When are more choices a bad thing? Some might say “never.” I strongly disagree. The variations of your offerings should not be like flavors of ice cream. Building out more and more products might seem like a sure way to drive more sales, for enterprise companies in particular. But vast portfolios with a complex and even redundant mix of offerings come with risks.
One thing is certain — too many products makes your job as a product manager much more difficult.
Maybe your company made one acquisition after another, resulting in several offerings that have similar functionality and the same target customers. Or maybe your organization defines a “product” as not what is delivered to customers, but as the myriad of ways it can be customized.
Managing this level of detail and marketing all of the variations to customers can overwhelm even the most productive of teams. Even worse, this can be compounded by a lack of corporate vision and understanding of the customer.
To succeed, a company must operate with two truths. It must know which customers it can serve exceptionally well. It also must know those it cannot serve, avoiding the temptation to be all things to all customers. Still, many companies fall into the “all the things” trap. Not only is this wasted effort — it is also the recipe for a bloated portfolio and overwhelmed teams.
Too many talented product managers are busy trying to deliver an exceptional customer experience. But instead, you are managing a massive portfolio that serves no one well.
I know it may feel hopeless some days. After all, you are just one person among a large product team — within an even larger group of people responsible for marketing, selling, and supporting the products. But one disciplined and tough-minded product manager has surprising power. You can help shape how the entire company thinks about what it delivers and how it goes to market.
You are ready for this herculean task — otherwise, you would not be reading this. You know how to determine which products your company should invest in and which ones it should divert resources from. Yes, this simplified and rational portfolio will make your job as a product manager easier. But even better — it will help your company focus on best serving its core customers.
Here are six ways to rationalize your product portfolio:
What does success look like? And which products are actually delivering? Internal issues can make it tough to get rid of products that are not contributing to the corporate goals and strategy. Get cross-functional agreement on which metrics you should use to analyze the success of each product. Real numbers are needed to deliver real value.
Do you really know your customer? Interview your customers to find out what they want and what they need. Gather research on what they like, dislike, and why. Then use those insights to craft realistic customer personas. This exercise will help you understand whether you are truly serving your customers. Then, you can make decisions about where to invest and where to scale back.
See the market
Are you a leader or a laggard? Are you reacting to or driving change? You need to be able to predict what will happen in the markets you serve — not using guesswork but by closely examining historical data, competitors’ moves and strategies, new technology, and emerging trends.

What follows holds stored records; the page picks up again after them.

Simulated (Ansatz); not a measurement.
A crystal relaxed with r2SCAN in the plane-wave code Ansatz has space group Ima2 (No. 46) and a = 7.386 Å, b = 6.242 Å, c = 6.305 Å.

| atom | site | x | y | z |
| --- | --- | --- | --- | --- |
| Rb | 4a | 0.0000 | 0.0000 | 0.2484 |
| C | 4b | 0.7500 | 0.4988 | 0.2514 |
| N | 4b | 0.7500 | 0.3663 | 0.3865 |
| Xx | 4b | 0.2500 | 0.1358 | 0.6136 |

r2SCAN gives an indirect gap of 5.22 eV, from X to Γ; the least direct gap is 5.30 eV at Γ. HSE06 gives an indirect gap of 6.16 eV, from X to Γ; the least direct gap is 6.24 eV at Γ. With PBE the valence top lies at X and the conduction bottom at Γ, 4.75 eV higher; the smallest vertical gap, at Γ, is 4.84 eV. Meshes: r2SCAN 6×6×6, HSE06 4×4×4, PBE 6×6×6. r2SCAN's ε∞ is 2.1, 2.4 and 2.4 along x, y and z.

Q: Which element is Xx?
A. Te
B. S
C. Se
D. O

What are you doing well right now? In even the most competitive markets, there are places where your company thrives. But where is your team at its best? You need to have clarity around what the team is capable of delivering and where there are skill gaps. Capture those strengths so that you can build on where you already perform well.
Roadmap the future
What is the plan? You need clarity and direction for the entire organization — help the team visualize the plan for what should be built across the portfolio and how it connects to the company’s overarching direction. Every company needs a true strategic roadmap that connects work to strategy.
What value do you think you will create by focusing on a few core areas? Which customers will be best served? Is the modeled outcome worth the planned effort? If you want more informed choices for your portfolio mix, you need to be prepared to forecast and present results to executive teams. Hold yourself and the product team accountable to what you committed to.
When it comes to ice cream, 31 flavor options are better than one.
But when it comes to product portfolios, more and more and more is not better because it is impossible to do everything well — better is better.
Once you have done the research and the analysis, built the roadmap, and modeled the outcomes, you will be able to affect real change. And finally stop wasting your time with orange creamsicle, rum raisin, and butter pecan.